The testing environment is Ubuntu 20.04.3 LTS installed on a machine with dual Intel Xeon E5-2699 v4 and Supermicro X10DAi motherboard. I try to compile and test VASP.6.3.0 with recent/latest Intel oneAPI base and hpc toolkits. I found that in order to pass all the tests, the following compiler option must be used:
FFLAGS += -march=core-avx2
As a comparison, the following compiler option will trigger some test errors:
FFLAGS += -xHOST
So I want to know how to correctly determine the -march flag when working with Intel oneAPI on Intel processors, for example, this case, -march=core-avx2?
The following is my test environment hardware and software specific information, for reference only:
You can find the proper codename in the first line of inxi -Cxxx output:
thus, use -march=broadwell
If not available you can always leave the detection of the proper family to the compiler, using -march=native
Interestingly, this native value to the -march option is not mentioned in man ifort, checked in versions 2021.3.0, 2021.4.0
BTW, maybe somebody knows: I have a desktop machine equipped with i5-10505 CPU, codename “Comet Lake”. There is no -march=cometlake option available. The closest codename seems to be “Icelake” but assembler sources generated using native and icelake do differ. So, which codename is appropriate for that CPU?
-xHost won’t work if you run the executable on a system with a smaller instruction set. The VASP page referenced before includes a mention of MPI. If the program ran on a cluster with some nodes that didn’t support the compiling node’s instruction set, that can cause problems.

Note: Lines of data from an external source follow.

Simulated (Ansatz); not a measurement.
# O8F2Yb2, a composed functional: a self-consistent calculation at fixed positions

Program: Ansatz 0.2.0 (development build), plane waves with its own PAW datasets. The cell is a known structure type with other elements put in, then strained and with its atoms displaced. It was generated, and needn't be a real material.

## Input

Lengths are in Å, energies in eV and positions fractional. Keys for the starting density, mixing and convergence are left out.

If you compile on machine A, and run on machine B,
where A and B uses the same CPU architecture, like both are broadwell, or whatever. Then -xHost should just work fine.
However, if B and A does not uses the same CPU architecture, there is a chance that as Dr. Fortran @sblionel said, if you still use -xHost on the compiling machine A, the code will run on A but may not run on machine B.
In this case, if you insist on compiling on A, you need to make sure use -march=XXX where XXX is for B, or for both A and B or the common denominator.
so it is broadwell, if want to run on you B which is xeon 2699v4, you need to use
If you A and Haswell which is earlier than Boradwell, and you want to run on both A and B, you use -march=haswell.
Yes, it seems there is no one-size-fits-all option, it requires you to know a little bit about the intel CPU codename. Actually Haswell, Broadwell, until coffeelake, and some Skylake there are no big difference, they all use AVX2. so -march=core-avx2 should just work.
If you can try to compile and run on the same machine, then -xHost is the best.
The issue you linked doesn’t suggest that -xHost “doesn’t work”, but rather that it is inappropriate for a mixed execution environment.
What -xHost does (I know, because I’m the one who implemented it) is query the CPU type. If it is an Intel processor, it applies the appropriate -x option for that processor, and that includes a check at the start of execution that the program is running on an Intel processor supporting the specified instruction set (or larger). If the compiling CPU is non-Intel, then it applies the appropriate -march option and omits the startup check. Even with -march, if you execute on a processor that doesn’t support the same instruction set as the compiling processor, the program may fail with an invalid instruction fault.
(Note that “Intel optimizations, for Intel compilers or other products, may not optimize to the same degree for non-Intel products.” Performance Index (intel.com))
Thank you for your in-depth explanation. By “a mixed execution environment”, do you mean situations where execution and compilation processors belong to different architectures?
According to the description here, the tests that trigger vasp error is caused by the following reason:
Hi John, Hi Roger,
I can confirm that this is an issue that is triggered by requesting AVX512 instructions (-xCORE-AVX512 or -xHost on an applicable host), and disappears when limiting things to AVX2.
We have not seen this before because only recently we acquired an AVX512 capable machine (a Cascade Lake Xeon).
I reproduced this with the Intel 220.127.116.11 compilers (which means some 2020 version of Parallel Studio --- confusing).
I have not checked whether it is solved in the new oneAPI distros, but will try to do so ASAP.
Based on the above comment, this issue is attributed to a problem with the current Intel oneAPI compilers & tools.
But no. the comment does not suggest “a problem with the current Intel oneAPI compilers & tools”. AVX512 vectorization can cause computations to occur in a different order, and floating-point computations can be sensitive to that. If the VASP test is looking for a specific exact value for some computation, any different instruction sequence, while mathematically still correct, can result in small (or sometimes not so small) changes in the final value.
The simplest thing, I think, is to not use -xHost when running the VASP validation test. You shouldn’t be using -xHost in an MPI environment anyway, unless all your nodes have the same processor.
If the VASP validation test is looking for an exact FP value, that’s its error. If it accepts a small variation, perhaps the range needs to be widened a bit to accommodate more advanced vectorizations.
That’s a gfortran option - at least, it’s not documented for ifort. But for gfortran, it behaves much the same as ifort’s -xHost, and I would not recommend that in a mixed-node environment. Instead, verify the instruction set level of all of the execution nodes and use the greatest common set.